BRIEF DESCRIPTION OF THE DRAWINGS

[0011] The invention is explained in further detail, and by way of example, with reference to the accompanying drawings wherein:

[0012] FIGS. 1A and 1B illustrate example timing diagrams of a raster line corresponding to an active video line in accordance with prior art standards.

[0013] FIGS. 2A and 2B illustrate example frame structures corresponding to a video frame in accordance with prior art standards.

[0014] FIG. 3 illustrates an example block diagram of an encoder that provides a composite video signal for displaying an image in accordance with this invention.

[0015] FIG. 4 illustrates an example data structure for storing the parameters associated with raster generation in accordance with this invention.

[0016] FIG. 5 illustrates an example block diagram of a raster generator in accordance with this invention.

[0017] FIG. 6 illustrates an example flow diagram of a raster generator in accordance with this invention.

[0018] FIG. 7 illustrates an example partial encoding of raster generation parameters in accordance with this invention.

[0019] FIG. 8 illustrates an example partial raster generation corresponding to the example parameter encodings of FIG. 7.

[0020] Throughout the drawings, the same reference numerals indicate similar or corresponding features or functions.

DETAILED DESCRIPTION OF THE INVENTION

[0021] FIG. 3 illustrates an example encoder 300 that provides a composite video signal for displaying video images from a source 10 to a display 20. As illustrated, the encoder 300 receives the video images from a digital video source 10, such as a DVD reader, an MPEG decoder, a computer system, and so on, and provides analog signals in a form that is compatible with a conventional display 20, such as a television receiver, a monitor, and so on. As will be evident to one of ordinary skill in the art, the encoder 300 may be used in other applications as well. For example, the encoder 300 may be used to provide a composite video signal to a transmitter that is configured to transmit the signal to a conventional display, or to provide the composite signal to a device that is configured to store and/or process composite video signals.

[0022] The example encoder 300 includes a picture element (pixel) datapath 310, a raster generator 320, a clock 330, and a raster definition 400. The datapath 310 is configured to provide the sequence of video information items corresponding to each active (displayable) line of the image, and the raster generator 320 is configured to augment the video image with the required raster synchronization and format to allow the active lines of the image to be displayed properly. The raster generator 320 and datapath 310 may also be configured to provide ancillary information, such as teletext, or calibration signals, to be included in the composite signal that is communicated to the display 20.

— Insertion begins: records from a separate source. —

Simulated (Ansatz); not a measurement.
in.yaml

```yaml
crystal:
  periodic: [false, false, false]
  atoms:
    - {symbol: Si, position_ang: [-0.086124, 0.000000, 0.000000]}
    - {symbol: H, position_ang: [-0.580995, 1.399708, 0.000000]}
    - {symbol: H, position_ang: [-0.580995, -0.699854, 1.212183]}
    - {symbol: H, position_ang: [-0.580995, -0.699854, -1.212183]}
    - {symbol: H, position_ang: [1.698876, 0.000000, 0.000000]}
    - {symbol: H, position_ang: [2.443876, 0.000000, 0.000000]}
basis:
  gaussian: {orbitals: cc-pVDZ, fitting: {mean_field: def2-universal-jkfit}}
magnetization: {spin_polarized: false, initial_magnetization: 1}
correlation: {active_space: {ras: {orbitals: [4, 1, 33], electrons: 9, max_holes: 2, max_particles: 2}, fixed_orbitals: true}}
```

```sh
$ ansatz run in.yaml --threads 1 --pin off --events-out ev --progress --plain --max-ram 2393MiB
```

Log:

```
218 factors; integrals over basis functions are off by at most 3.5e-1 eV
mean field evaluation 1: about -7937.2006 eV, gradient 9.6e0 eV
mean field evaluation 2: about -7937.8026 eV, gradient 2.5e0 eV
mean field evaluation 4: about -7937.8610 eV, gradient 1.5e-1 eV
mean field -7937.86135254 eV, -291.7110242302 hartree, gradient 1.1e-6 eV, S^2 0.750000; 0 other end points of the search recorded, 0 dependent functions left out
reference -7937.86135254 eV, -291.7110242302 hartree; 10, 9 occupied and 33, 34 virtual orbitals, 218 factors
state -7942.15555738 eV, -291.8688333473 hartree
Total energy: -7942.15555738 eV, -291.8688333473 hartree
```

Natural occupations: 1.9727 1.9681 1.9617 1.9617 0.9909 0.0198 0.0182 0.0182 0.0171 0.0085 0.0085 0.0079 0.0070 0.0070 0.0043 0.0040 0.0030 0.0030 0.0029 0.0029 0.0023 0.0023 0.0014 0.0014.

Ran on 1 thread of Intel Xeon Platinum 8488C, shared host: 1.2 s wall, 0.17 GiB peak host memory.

[0023] In accordance with this invention, the raster generator 300 provides the required raster signaling by processing parameters contained in the raster definition 400. In a preferred embodiment, the raster definition 400 is contained in a programmable memory, although any of a number of alternative embodiments are feasible. For example, the raster definition for a variety of raster formats may be precoded in a memory area an integrated circuit, and the appropriate raster definition is selected via a format switch (not illustrated). The format switch may be externally controllable, or it may be preset during manufacturing to produce encoders of each specific format. By using a directly programmable memory, wherein each parameter of the raster can be programmed into the encoder 300, the encoder 300 can be freely programmable to accommodate the use of existing or new standards, after the manufacture of the encoder 300. Also, by allowing each parameter of the raster generation to be programmable, the responsibility of the manufacturer of the encoder 300 for directly supporting multiple raster standards is substantially eliminated, allowing design resources to be allocated to activities that are potentially more profitable.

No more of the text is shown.